Maureen Callahan
Author Interview - Maureen Callahan
Author I draw inspiration from: Christopher Hitchens. Question everything and everyone, even Mother Teresa.
Favorite place to read a book: On my couch next to a big window while it rains or snows.
Book character I’d like to be stuck in an elevator with: Jack Reacher. He'd get us out fast.
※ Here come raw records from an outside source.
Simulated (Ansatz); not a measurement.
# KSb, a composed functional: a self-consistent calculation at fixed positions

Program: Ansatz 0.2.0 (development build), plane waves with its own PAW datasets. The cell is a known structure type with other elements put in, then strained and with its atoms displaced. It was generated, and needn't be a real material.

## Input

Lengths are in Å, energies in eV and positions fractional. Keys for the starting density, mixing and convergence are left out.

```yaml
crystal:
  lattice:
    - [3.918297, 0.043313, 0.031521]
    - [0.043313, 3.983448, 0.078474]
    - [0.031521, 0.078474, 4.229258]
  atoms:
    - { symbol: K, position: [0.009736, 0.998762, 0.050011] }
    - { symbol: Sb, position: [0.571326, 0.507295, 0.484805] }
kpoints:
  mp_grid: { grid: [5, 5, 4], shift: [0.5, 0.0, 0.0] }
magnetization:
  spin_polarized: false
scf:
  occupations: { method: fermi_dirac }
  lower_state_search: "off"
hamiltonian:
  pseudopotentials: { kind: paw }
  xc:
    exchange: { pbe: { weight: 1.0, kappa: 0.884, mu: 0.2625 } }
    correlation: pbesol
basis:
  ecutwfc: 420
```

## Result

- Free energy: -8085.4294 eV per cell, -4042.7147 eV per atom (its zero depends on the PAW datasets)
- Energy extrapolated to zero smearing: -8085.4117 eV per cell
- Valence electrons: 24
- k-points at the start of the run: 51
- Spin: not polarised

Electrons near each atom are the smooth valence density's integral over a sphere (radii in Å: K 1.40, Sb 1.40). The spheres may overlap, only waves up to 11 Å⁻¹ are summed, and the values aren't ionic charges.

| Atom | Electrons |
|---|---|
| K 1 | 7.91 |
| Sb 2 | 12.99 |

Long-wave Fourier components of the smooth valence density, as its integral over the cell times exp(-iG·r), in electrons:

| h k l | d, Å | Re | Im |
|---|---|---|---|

The moment I knew I wanted to become an author: In 4th grade, we were required to participate in a Young Authors contest. We each had to write a story, then typeset it and design the cover and stitch the book together. (Mine was about a ballerina, a child prodigy, who is paralyzed in an accident -- tells you where my head was at.) The winners got to attend an event with the YA author Ellen Conford, who I knew from her great book DEAR LOVEY HART, I AM DESPERATE. She was so kind and encouraging, even though to me she was the most famous person I'd ever met. Above all: Here was a woman who published books for a living! It was the first time I knew that all the adults around me were saying: "This is something you could do, too."
Hardback, paperback, ebook or audiobook: Hardback and paperback, but most especially hardback with crinkly cellophane covers, library-style.
The last book I read: EDUCATED: A MEMOIR, by Tara Westover. Knocked me out every which way.
Pen & paper or computer: Computer.
Book character I think I’d be best friends with: Lenù from Ferrante's Neapolitan novels. Smart, imperfect, self-aware and self-possessed, a working writer who is endlessly questioning and trying — even as she's convinced her own best friend is far more brilliant.
If I wasn’t an author, I’d be: An archaeologist.
Favorite decade in fashion history: Two: the 1920s and the 1990s. Both were a wholesale rejection of conventionality and both re-imagined glamour — sui generis.
Place I’d most like to travel: Until commercial space flight is ready, the Galapagos Islands.
My signature drink: Vodka martini, slightly dirty, olives.
Favorite artist: This is so hard -- to pick among eras and movements is impossible. I'll name a few of the last 100 years or so (including architects): Antoni Gaudí, Louise Bourgeois, Frank Lloyd Wright, Picasso (a clichéd reply but unavoidable), Alexander Calder, Jean-Michel Basquiat, Lucian Freud, Kara Walker, and the great prank that was Nat Tate. Most recently, the border-wall piece by JR is one of the most impactful things I've seen in awhile.
Number one on my bucket list: I try not to think about death more than I already do.